Check Point reported that three unnamed UK firms had been targeted by a hacker known as the Florentine Banker, using a scam that was frightening in its simplicity. The fraudster used a succession of fake emails and lookalike web domains in what was essentially a classic phishing scheme.

In December 2019, four attempts were made to wire the money to fraudulent bank accounts set up in the UK and Hong Kong. Around half the money was salvaged thanks to emergency intervention measures. The rest, however, appears to be gone forever.

A rising trend

Richard Horne is a partner at PwC who focuses on cybersecurity. He says there is a growing trend towards online criminal gangs setting their sites on financial institutions. Like the phishing emails against which we are forever warning our elderly loved ones, the criminals use the simple bait of an email containing a link that looks innocuous, trustworthy or both.

Click the link, however, and the recipient downloads malware or is perhaps duped into providing login information that then gives the criminals open access to company networks. In the case of the Florentine Banker, senior executives were typically targeted. In the first stage of the attack, all it took was to send emails to two such individuals.

One unwittingly provided login credentials, and the criminals had their foot in the door. From there, the attacks continued over a period of weeks, with each new successful target providing more information about the company and allowing the scammers to tighten their grip.

The perfect target

It is easy to assume that hackers would steer clear of financial institutions due to the controls that we can reasonably expect to be in place. However, the prize is seen to be worth the price according to Maten Ben David, a Check Point analyst. He stated in his report that private equity and venture capital businesses are “the perfect target” due to their routine involvement in significant money transfers.

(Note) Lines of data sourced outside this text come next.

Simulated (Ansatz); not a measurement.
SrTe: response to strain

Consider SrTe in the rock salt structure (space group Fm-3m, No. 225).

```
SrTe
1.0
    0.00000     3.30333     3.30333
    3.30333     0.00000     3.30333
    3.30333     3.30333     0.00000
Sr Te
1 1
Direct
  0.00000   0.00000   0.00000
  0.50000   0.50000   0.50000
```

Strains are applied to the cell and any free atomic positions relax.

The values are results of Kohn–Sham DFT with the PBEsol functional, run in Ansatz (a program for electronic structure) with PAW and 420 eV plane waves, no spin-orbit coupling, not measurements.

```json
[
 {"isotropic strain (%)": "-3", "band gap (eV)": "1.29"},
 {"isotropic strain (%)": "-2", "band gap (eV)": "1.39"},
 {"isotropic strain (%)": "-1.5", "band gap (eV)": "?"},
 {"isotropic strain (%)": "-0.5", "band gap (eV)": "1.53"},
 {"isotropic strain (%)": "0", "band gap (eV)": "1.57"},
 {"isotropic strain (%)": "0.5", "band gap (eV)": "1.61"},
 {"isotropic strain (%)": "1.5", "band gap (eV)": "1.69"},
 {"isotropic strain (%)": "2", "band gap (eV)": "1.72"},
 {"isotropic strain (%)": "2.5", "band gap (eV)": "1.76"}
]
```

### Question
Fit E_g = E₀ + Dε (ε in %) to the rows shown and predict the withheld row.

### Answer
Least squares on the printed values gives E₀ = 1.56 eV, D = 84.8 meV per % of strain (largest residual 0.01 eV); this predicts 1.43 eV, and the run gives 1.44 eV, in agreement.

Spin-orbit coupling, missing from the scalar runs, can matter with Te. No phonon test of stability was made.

Cybersecurity is a high priority and a 2018 survey by PwC showed that 41 percent of analysts and investors worry about being a victim of cybercrime and cyberattacks. Especially considering that a recent report by PrivacyAffairs revealed that cyberattacks have increased by 440% over the last 10 years.

This made it the largest business risk, up from fifth in 2017. The latest events show that there is always more to do and standing still is no way to stay a step ahead of the fraudsters.